The set $\{1, 2, 3, 4, 5\}$ has measure $5$ under the counting measure but could in no way be considered a continuous set. Can you clarify? Do you mean Lebesgue measure on the reals? That's a very particular special case that the OP said nothing about.

The OP specifically asked about countable and uncountable sets in general, and said nothing about Lebesgue measure or the real numbers.

Quote:
 Originally Posted by romsek I should have probably included some verbiage about the underlying set the countable set is embedded in. My point was that given any countable set of real numbers, generally the rationals, there are infinitely many numbers between any two of them no matter how small the distance between them is.
But the OP said nothing about the real numbers. Perhaps that's what they had in mind but I wish they'd confirm that point.

Now by distance, you are assuming the sets in question have a metric. And by using the word between, you are assuming there's an order. There are many countable ordinals whose order structure as ordinals is quite wild. IMO you are assuming way more than the original question asked.

What if I biject the rationals to the natural numbers and use that order? Then there is no rational between any two others. So again, you are assuming the usual order on the real numbers, things that the OP said nothing about.

I do agree that the OP may be thinking about the real numbers. I'm not much of a mind reader. I feel that responses to the question should help the OP clarify their own ideas, not just slather on more unspoken assumptions. My opinion.

Quote:
 Originally Posted by romsek This shouldn't be any sort of point of contention, it's simply an expression of the density of the reals on the rationals. (and vice versa)
Yes but those extra assumptions (in my opinion of course) blur and obfuscate the issues raised by the OP's question, which said nothing about the real numbers or order properties.

Quote:
 Originally Posted by romsek You're arguing just to argue.
I can see how you might think that. On the contrary, I'm arguing because people are assuming things the OP never mentioned, such as distance, order, and density. The OP asked if you can somehow map a countablye set on an uncountable set using a countable sequence of maps, and the answer to that is no, as I explained earlier.
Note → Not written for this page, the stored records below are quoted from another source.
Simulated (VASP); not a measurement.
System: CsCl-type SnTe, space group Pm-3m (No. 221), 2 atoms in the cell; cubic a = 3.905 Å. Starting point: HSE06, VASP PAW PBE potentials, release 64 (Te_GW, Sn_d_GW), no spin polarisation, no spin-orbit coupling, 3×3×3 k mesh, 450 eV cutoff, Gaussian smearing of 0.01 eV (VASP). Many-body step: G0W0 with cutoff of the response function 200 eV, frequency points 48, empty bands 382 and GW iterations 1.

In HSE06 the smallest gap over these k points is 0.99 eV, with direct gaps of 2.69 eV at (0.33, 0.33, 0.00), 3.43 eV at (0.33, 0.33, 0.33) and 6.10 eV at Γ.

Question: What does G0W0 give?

I don't think it helps the OP's thought process to assume all their unspoken assumptions, without pointing out that these are special cases. If they use the word map, that has a very specific meaning in math and it doesn't hep the OP to pretend you can somehow map a countable set on an uncountable one by taking limits. That is very far off the point of what the OP asked, even if that's (perhaps, perhaps not) what they meant.

Perhaps when you say I'm arguing just to argue, what you really mean is that I can't read people's minds, I can only read what they write.

Last edited by Maschke; April 25th, 2018 at 03:38 PM.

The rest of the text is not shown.